Spray on the Mist to Snuff the Fires
| Boston
Suddenly an oil fire breaks out in a turbine engine on a cruise ship plying the waters of the North Sea.
Overhead, small nozzles are activated by the heat of the fire. A cloud of thick mist envelopes the turbine, snuffing the fire in about 80 seconds.
Water from standard sprinklers could have warped the turbine (as the cold water hit the hot engine). But the misty blast saved the costly turbine, stopped the fire quickly, used less water than a sprinkler, and did less damage.
Could this misty cloud be the ''magic bullet'' that radically changes how fires are extinguished from engine rooms to bedrooms in the future? If the mist proves to douse fires under all circumstances, will it help reduce America's arson and fire death rate, one of highest among industrialized nations?
''Probably every major fire research organization or lab around the world now has some kind of water-mist fire-suppression research going on,'' says Carl Miller, CEO of Factory Mutual Research Corp. in Norwood, Mass., the world's largest fire research center.
''I don't want to call it the panacea for fire problems,'' says Larry Maruskin, a fire protection specialist with the United States Fire Administration in Maryland, ''but it has the potential. The US Navy and the Coast Guard are looking into it, and corporations are looking into it for hotels, condos, and manufactured homes.''
Water-mist fire-suppression systems differ from widely used sprinklers in several ways. Technically, mist-producing nozzles use pressure up to 4,000 pounds per square inch, and produce mist.
Sprinklers simply spray water on a fire much like a thumb held over the end of a water hose. And they often cause high collateral water damage.

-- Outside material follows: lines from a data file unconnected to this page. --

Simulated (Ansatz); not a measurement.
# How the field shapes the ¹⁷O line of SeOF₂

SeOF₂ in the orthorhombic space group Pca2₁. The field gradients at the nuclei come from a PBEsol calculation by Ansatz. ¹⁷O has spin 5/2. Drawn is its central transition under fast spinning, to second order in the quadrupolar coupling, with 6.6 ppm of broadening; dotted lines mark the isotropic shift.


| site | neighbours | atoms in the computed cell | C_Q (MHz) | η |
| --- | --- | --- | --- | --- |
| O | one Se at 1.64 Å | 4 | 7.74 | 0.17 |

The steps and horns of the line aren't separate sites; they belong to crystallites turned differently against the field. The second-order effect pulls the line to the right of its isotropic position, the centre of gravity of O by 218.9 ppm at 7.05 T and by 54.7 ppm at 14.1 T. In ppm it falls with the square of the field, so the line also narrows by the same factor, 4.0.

Experts say water-mist suppression has proven to be effective under some circumstances, so far mostly in marine environments, for three basic reasons:
* The intense mist increases the total surface area of the water available to absorb the heat of a fire. This maximizes the evaporation rate of the water and takes heat away from the flames.
* The expanding water vapor reduces the amount of oxygen in the vicinity of the fire, thereby reducing or extinguishing the flames.
* Because the mist is suspended in the air, it reduces the heat transfer between the flames and nearby objects by scattering or absorbing the heat.
In Europe a number of cruise ships and passenger ferries have added water-mist systems in machinery rooms, cabins, and dining rooms with good results.
''Water-mist systems require smaller pipes and smaller water storage [tanks], and this adds up to a weight savings in ships,'' says Robert Solomon, senior fire protection engineer at the nonprofit National Fire Protection Agency (NFPA). NFPA establishes standards for most of the fire codes for communities across the US.
Although water-mist fire suppression has been around since the 1920s in basic form, what has prompted renewed interest are new international maritime regulations and the need to find an alternative to Halon, a chemical widely used in extinguishing fires, but recently banned because it depletes the ozone layer.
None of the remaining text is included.